The Writing Wisdom of William Zinsser

William Zinsser wrote the all-time popular book, On Writing Well. Here are some choice quotes from the book:

On the writing process:
Writing is hard, even for the pros, the more you do it, the (slightly) easier it gets. Writing is rewriting. Being a writer isn’t about being a certain type of person, it’s about doing the work.

The purposes that writers serve must be their own. What you write is yours and nobody else’s. Take your talent as far as you can and guard it with your life. Only you know how far that is: no editor knows. Writing well means believing in your writing and believing in yourself, taking risks, daring to be different, pushing yourself to excel. You will write only as well as you make you

Never hesitate to imitate another writer. Imitation is part of the creative process for anyone learning an art or craft…. Find the best writers in the fields that interest you and read their work aloud.
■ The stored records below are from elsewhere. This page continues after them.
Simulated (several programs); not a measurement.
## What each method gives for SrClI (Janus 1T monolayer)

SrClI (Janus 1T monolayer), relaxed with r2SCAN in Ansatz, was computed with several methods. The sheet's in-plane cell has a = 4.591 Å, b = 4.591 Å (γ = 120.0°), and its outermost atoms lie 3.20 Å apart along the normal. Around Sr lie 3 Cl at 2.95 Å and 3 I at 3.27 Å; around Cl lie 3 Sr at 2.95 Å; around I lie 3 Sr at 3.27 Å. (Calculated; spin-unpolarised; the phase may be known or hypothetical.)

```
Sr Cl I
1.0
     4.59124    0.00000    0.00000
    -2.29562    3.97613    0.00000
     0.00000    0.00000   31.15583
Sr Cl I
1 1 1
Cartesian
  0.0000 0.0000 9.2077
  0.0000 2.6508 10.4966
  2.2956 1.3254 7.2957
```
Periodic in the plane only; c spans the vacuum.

Learn to write about place, because “people and places are the twin pillars on which most nonfiction is built”

Don’t ever become the prisoner of a preconceived plan. Writing is no respecter of blueprints.

On style:
Style is sounding like you on the page, not like anyone else. Zinsser writes:

Sell yourself, and your subject will exert its own appeal. Believe in your own identity and your own opinions. Proceed with confidence, generating it by willpower. Writing is an act of ego, and you might as well admit it. Use its energy to keep yourself going.

On words
Read your articles out loud to see how they flow. Don’t use words you wouldn’t use in the course of normal conversation. Avoid jargon and cliches. Less is more. Active v. passive.

On interviews
Write questions out beforehand. Use some form of shorthand to take notes even if you’re recording. Get more material than you think you’ll need. Pay attention to detail. I didn’t realize how much of this I’d absorbed until I read his chapter on interviews then looked at the notes I’d made for that Digital Journalism Camp class on conducting interviews – his influence is obvious.
You will be resented if you inquire about facts you could have learned in advance.
Learn to interview others and weave their quotes into your writing. “Whatever form of nonfiction you write, it will come alive in proportion to the number of ‘quotes’ you can weave into it as you go along”

On leads and endings
If the first line of your story doesn’t grab readers, they’ll never read the second. Hook them with the lead and keep the good stuff coming. Even when you’re writing nonfiction, writing has to be entertaining for people to stick around. Pay attention to how you finish things. Don’t just re-state the lead – circle back to an opening anecdote, close with a bang-up quote, or simply finish telling the story.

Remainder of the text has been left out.